Anti-Semitism in 2006

By SHEILA SONNENSCHEIN

Early this year, our oldest was playing badminton in his high school PE class when a student on the opposite team spiked the birdie at him, saying “What now, stupid Jew?”

A few weeks later, our younger son was playing with his X-Box Live, a video game system that can be played with people anywhere in the world. An opponent made a joke through the microphone. “What’s the difference between a Jew and a pizza? A Jew screams in the oven.”

Horrified, I asked our 14-year-old how he felt hearing those words. “I was shocked and speechless,” he said. “It wasn’t really a joke. It was criticism.”

I don’t believe that what my boys heard was directed to them personally. What is troubling, however, is that not only did the X-Box opponent make an anti-Semitic joke but he did so without regard to whether the person on the other end was Jewish.

Not only had my sons experienced these incidents right in the heart of America, but it was just last year that my parents’ house was vandalized. At first, my mom and dad saw the toilet paper and thought it was a practical joke, until they saw “Jew” written on their sidewalk with a Jewish star.

Twenty-two years ago, when I was 20, I traveled to Europe with a friend. We visited Mauthausen concentration camp in Austria. I noticed the surrounding lush greenery as we made our way up the hill, and shuddered. How could a death camp lie behind such beauty?

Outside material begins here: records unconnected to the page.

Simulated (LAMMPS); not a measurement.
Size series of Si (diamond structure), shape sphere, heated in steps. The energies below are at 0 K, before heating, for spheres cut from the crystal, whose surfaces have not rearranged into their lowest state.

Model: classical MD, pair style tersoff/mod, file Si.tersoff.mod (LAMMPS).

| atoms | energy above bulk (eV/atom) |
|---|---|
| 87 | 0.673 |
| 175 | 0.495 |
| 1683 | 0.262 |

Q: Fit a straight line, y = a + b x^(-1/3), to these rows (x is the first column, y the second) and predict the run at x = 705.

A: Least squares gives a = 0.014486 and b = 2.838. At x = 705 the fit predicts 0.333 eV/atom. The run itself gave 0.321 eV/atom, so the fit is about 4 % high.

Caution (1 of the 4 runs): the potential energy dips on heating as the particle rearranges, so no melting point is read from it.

As I walked up to the entrance booth, I felt disgust that I had to pay a fee to see a place where some of my father’s family perished. I remember walking through the massive opening, barracks on one side and crematorium on the other. I saw a pit where humans were worked to death, literally. The place was desolate.

With this in mind, I am sickened by Iranian President Mahmoud Ahmadinejad’s repeated denials of the Holocaust and his call for Israel to be “wiped off the map” during his string of anti-Israel remarks Oct. 26. In addition to the United States, Israel is my homeland. It is a place where I can feel that I’m in the majority, where more people than not are celebrating the same holidays I am, where I can get as close as possible to the site where the Jewish Temple once stood.

The Jewish psyche is one of trepidation. Could the Holocaust ever happen again? Will my family and I need to move to another country just as thousands of my Jewish people have done, to escape discrimination and persecution? Just this year, 23-year-old Ilan Halimi was brutally tortured and died in France, apparently because he was Jewish.

I am thankful that France, Germany, Austria and the United States condemned the Iranian president’s remarks, but individuals must do more to make sure people like Ahmadinejad don’t succeed in teaching hatred and falsehood. The least we can do is tell our children about these incidents of anti-Semitism. Let your family know what happened to my children. Don’t be afraid to have a discussion. Tell your youngsters, your teens, anyone in your family how wrong it is to say these things.

Now I look back to the time I spent at Mauthausen and realize that the entrance fee went for a good cause. If it weren’t for some kind of payment, perhaps these concentration camps and their victims wouldn’t be memorialized. Perhaps they wouldn’t exist as proof for future generations.

Sheila Sonnenschein is a freelance writer, community advocate and stay-at-home mother of four.